Permission to Quit

It’s 10K Season in Richmond. In about a week more than 40,000 runners will descend on the city and make their way up Monument Avenue and back. For the last four years, I have been one of those runners. This year I am not.

Last year I woke up on the day of the race and didn’t feel great. Not horrible, but not great. Marginal. But I had signed up and trained. I had to do it; surely I would always wish I had run. Always regret not doing it. So I ran and then that afternoon curled up in bed and shivered while my head throbbed. Clearly, running had been a bad idea.

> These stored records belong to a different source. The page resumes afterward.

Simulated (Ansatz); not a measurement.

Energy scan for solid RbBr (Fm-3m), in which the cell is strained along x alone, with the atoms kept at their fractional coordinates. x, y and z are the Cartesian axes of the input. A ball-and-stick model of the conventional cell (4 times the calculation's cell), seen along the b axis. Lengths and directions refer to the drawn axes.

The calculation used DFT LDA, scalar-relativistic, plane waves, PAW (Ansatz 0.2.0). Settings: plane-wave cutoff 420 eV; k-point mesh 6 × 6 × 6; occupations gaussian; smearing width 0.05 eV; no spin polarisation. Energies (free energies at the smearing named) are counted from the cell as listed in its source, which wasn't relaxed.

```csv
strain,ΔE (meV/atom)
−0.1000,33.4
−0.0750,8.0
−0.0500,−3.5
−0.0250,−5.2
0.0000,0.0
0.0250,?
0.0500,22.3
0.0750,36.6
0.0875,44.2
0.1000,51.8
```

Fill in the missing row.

Reflecting on it a year later, I’m sure that I would not have regretted staying home; but I do sort of regret pushing my body to run six miles, when what it needed most was to rest. I loved the feeling of finishing the 10K for the first time at age 30. I also love the feeling of walking to work and going to the gym most days. I love that I can run a mile pretty much anytime I want (something I couldn’t do pre-10K training four years ago). Choosing not to train for and run the 10K this year hasn’t made me love any of these things less.

I can be stubborn. And this coupled with the persistent societal message that “quitting is bad” makes it hard for me to walk away from things. But sometimes we need to, right? Is not running that race, or turning down that meeting request really so terrible? I say no. Not if I’m not passionate about it. And certainly not if it frees up time and space for the people and things that I love.

In fact, perhaps the thing we most need to quit, is being hard on ourselves about all those little things we feel we shouldn’t quit.